Welcome back flatlanders. First, a personal note: I have been travelling a lot in the last couple of weeks, and therefore have been remiss in my blogging. I promise to try to do better. But it was worth it. I went to “the” quilting show in Paducah Kentucky. If you are a quilt fan, follow this link to see the Best in Show quilt (you can skip the video at the top and just scroll down to see the quilt itself). I promise that you will be amazed!
Now back to data. In this post, I want to tackle one of the first things you need to know about DAX and your data model: how to add calculations (measures) that you need. Before we dive in, let’s review the uses for DAX (Data Analysis Expressions). DAX is the language used once you are inside the Power BI Desktop (or DAX Studio and Tabular Editor) to build four different types of content:
- New tables
- New columns (calculated columns)
- Row level security roles
Always try to create new columns and new tables as far upstream as possible and as far downstream as necessary (shout out to the great Matthew Roche for coining this aphorism). What does it mean exactly? It means do everything you can to avoid creating new columns or tables in the Power BI Desktop using DAX. Why? Because these creations do not compress as well as columns and tables that are imported into the Desktop from the Power Query Editor. But sometimes you don’t have access to the source (e.g. if it is in a database). Your next best option is to do the work in the Power Query Editor. Failing that option, you will have to use DAX.
With that disclaimer firmly in mind, let’s explore how to create a calculated column, a measure and an iterator measure. Measures are calculations that are not present in the data. If you think about it, one of the great strengths of Power BI is the ability to bring data together from a variety of sources. If you do that, it is highly likely that you won’t have all the calculations you might want because the data has never been ‘all together’ before. Here’s an easy example for us to start with:
In this case, we have a column for quantity and we have a column for the unit price, but we don’t have a column with the total price paid for each row (e.g. [Quantity]* [UnitPrice]). Now we Flatlanders instinctively want to reach for a column to solve this problem. And you can….but try to create the column either in the source or in the Power Query Editor. Assuming you can’t or won’t do either of these things, here’s how you would write the DAX to create this column:
Total Sale=’All Sales'[Quantity] * ‘All Sales'[UnitPrice]
Notice a couple of things in Version A:
- There is no function in this formula (and DAX is a functional language).
- Column names are enclosed in square brackets.
- The table names are enclosed in single quotations (this is only required if there is a space in the table name, but I use single quotes all the time because I can’t be bothered to remember when to use them).

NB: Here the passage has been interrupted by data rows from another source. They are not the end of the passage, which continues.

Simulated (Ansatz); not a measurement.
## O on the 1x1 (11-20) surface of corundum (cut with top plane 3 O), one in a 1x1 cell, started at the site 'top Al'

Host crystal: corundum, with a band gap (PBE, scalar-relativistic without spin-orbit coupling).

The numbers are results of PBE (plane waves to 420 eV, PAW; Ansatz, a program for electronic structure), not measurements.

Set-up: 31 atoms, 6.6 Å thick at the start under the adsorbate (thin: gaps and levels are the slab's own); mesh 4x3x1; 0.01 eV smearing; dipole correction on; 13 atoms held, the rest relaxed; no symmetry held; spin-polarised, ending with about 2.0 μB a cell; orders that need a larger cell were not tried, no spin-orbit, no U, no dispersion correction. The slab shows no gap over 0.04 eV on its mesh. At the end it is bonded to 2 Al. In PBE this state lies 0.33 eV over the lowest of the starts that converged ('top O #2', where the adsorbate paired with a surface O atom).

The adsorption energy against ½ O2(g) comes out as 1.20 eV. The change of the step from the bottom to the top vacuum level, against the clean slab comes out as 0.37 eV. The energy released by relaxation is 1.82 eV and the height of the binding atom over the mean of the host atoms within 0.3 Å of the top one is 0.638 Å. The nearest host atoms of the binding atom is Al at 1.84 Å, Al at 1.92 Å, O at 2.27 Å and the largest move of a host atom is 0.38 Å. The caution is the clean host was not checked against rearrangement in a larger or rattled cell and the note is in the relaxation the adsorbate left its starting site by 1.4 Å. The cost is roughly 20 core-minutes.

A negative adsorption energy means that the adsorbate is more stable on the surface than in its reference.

This is the expression that will produce a new column called [Total Sale]. Once the column is there (whether you added it further upstream or used DAX to calculate it as we are doing here) you can now use DAX to add it up. In other words, you can write a measure using this column now:
Total Sales=SUM(‘All Sales'[Total Sale])
Notice a couple of things in Version B:
- Now we see a function–in this case the function SUM.
- The column name is accompanied by its table name. When you reference a column name in DAX, you always “fully qualify” it by putting its table name in front of it.
More importantly, there is a major difference between Version A and Version B. Version A produces a column where the calculation is performed row by row. Version B adds up the entire column. Let’s look at a Version C, which is wrong:
Wrong Total Sale= SUM(‘All Sales'[Quantity])*SUM(‘All Sales'[Unit Price]])
Notice a couple of things about Version C:
- Here we see the use of a function twice: once to add up the [Quantity] column and once to add up the [UnitPrice] column. This version is wrong because it is written as if we are creating a column and as if we are creating a measure (in other words it is a mashup of versions A and B). And while some mash ups are better together, some are just wrong. This is just wrong. It won’t work.
- (I have included this incorrect construction because when I first started writing DAX I always tried to write the expression this way and could not wrap my head around why it wasn’t working.)
Understanding why Version C doesn’t work involves understanding how DAX ‘thinks’. (I know, DAX is inanimate and doesn’t think per se, but if you have ever wrestled with writing an expression, you will believe DAX is a living, breathing entity with a mind of its own!) DAX ‘thinks’ in columns primarily. The default behavior when you write a DAX expression is for the entire column to be computed in one ‘gulp’. This is one of the reasons DAX is so fast. But what happens if you need to calculate something on a row by row basis? Look at the example above again–if we just added up the [Quantity] column and the [UnitPrice] column and then multiplied them together, we would get the wrong answer.
This is an example of a calculation that must be performed row by row. When you are confronted with this situation, you have two choices:
- Compute a calculated column that multiplies [Quantity] by [UnitPrice] and returns a value for each row (Version A)
- Write a measure that adds up the calculated column (Version B)
You can write a single measure that does both at once. If you don’t have a column that computes the total for each row, you don’t have to create one. Instead, use DAX to write a measure that will ‘iterate’ (go row by row) and calculate the total for each row and then add them up.
Total Sales Iterator=SUMX(‘All Sales’, ‘All Sales'[Quantity] * ‘All Sales'[Unit Price])
Notice a couple of things in Version D:
- This expression uses the function SUMX. The presence of an X at the end of the function tells DAX to perform the calculation row by row. Functions with an X at the end of them are called iterators. The first argument of the expression is the table that you want to iterate on. The second argument is the calculation you want performed.
- You will not see the individual row results. The iterator function keeps track of them in memory, but does not materialize (“show”) them to you. If you need to see the results row by row, you have to create a calculated column. When you use the measure in a visual, it will materialize the results.
- If you need to use one of the individual row results in a slicer or filter, you will have to create a calculated column. You can’t use a measure in a slicer or a filter.
Of all four options, Version D is the most effective if you do not have a column already present. The key here is understanding that DAX’s natural behavior is to gobble up columns. If you want to compute something row by row, you will have to use either a calculated column (Version A) and then a measure (Version B) or an expression using an iterator (Version D).
How can you practice this DAX? Easy. Build yourself a very small table in Excel with two columns [Unit Price] and [Quantity]. Bring that table into Power BI, and use each of the versions in turn. Remember, for Version A, you need to choose “New Column” first. For Version B, you need to choose “New Measure”. For Version C, it doesn’t matter if you choose new column or new measure–both will error out. For Version D, you need to choose “New Measure”.